Source: Audit reveals deep-rooted operational failures at Bulawayo City Council – herald
Vusumuzi Dube, vusumuzi.dube@sundaynews.co.zw
A RECENT internal audit of the Bulawayo City Council has laid bare a range of structural and operational weaknesses that continue to undermine the city’s ability to support business activity, raising fresh questions about governance, infrastructure and the pace of reform in Zimbabwe’s second-largest city.
The audit that was necessitated by the need to assess the local authority’s ease of doing business was conducted over several months and circulated internally late last year.
It found that critical municipal processes remain fragmented and heavily reliant on manual systems, a situation that has resulted in inconsistent service delivery and duplicated work across departments.

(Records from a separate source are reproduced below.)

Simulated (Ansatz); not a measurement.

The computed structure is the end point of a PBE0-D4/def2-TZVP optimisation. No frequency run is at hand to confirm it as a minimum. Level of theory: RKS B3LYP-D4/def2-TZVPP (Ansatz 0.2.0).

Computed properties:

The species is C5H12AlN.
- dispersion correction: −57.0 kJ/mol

For businesses, the report noted that these inefficiencies translate into delays, uncertainty and uneven customer experiences that erode confidence in the local authority.
The administrative shortcomings are compounded by severe infrastructure deficits that the audit describes as among the most pressing constraints on Bulawayo’s economic recovery.
In a survey cited in the report, 93,8 percent of businesses said poor infrastructure had directly affected their operations.
Respondents pointed to dilapidated roads, frequent water shortages, inadequate drainage systems and unreliable waste management services as persistent obstacles to productivity and growth.
“We noted that while the city has deployed several digital initiatives including the BlueDot notification system for application status updates, online service application portals, online digital payments and a partially implemented electronic document management system, these systems operate in isolation.
“Departments such as Town Planning. Health Works and Water and Sanitation use independent platforms that do not communicate with each other. Applicants are therefore required to submit the same information multiple times when applying for related services. Although initial submissions are digital, physical files are still manually transferred between departments for review and approval,” reads the report.
The report noted that a survey revealed that 73 percent of businesses experienced confusion when dealing with multiple systems, with staff interviews revealing that they were frustrated with having to enter the same data repeatedly, additionally, process mapping identified 23 points where manual interventions occur, presenting opportunities for automation to improve efficiency.
It was noted that despite the availability of digital platforms, 32 percent of applications still follow predominantly manual workflows, furthermore, there is significant departmental resistance, as some teams continue to use manual registers in conjunction with the digital systems.
Additionally, key steps, such as site inspections and inter-departmental consultations have not been digitised and remain entirely manual.
“The overall average turnaround time for applications has improved significantly from 45 days to 18 days. However, considerable variability remains across departments and application types.
Notably, only 32 percent of applications meet the targeted two-week timeline per department with the Water and Sanitation department identified as the primary bottleneck. Some applications in this sector have been pending for more than 90, days underscoring the extent of the delays.
“Several factors contribute to these challenges. Firstly, there are workload disparities: the Water and Sanitation Department manages thrice as many applications as other units, yet lacks a dynamic resource-allocation mechanism responsive to application volume, furthermore, approximately 42 percent of applications necessitate additional information, highlighting a prevalence of incomplete submissions.
The lack of a standardised pre-submission checklist further exacerbates this issue,” reads the report
The report noted that another contributing factor is the emergence of capacity constraints, notably critical staffing shortages, such as having only two water engineers instead of the required five and an ageing workforce that lacks effective succession planning.
In terms of infrastructure, the state of the city’s roads has increased transport costs and vehicle maintenance expenses, while erratic water supplies have forced some firms to scale back production or invest in costly alternatives, with the report noting that a survey found that 93,8 percent of businesses in
Bulawayo face significant challenges that affect their operations.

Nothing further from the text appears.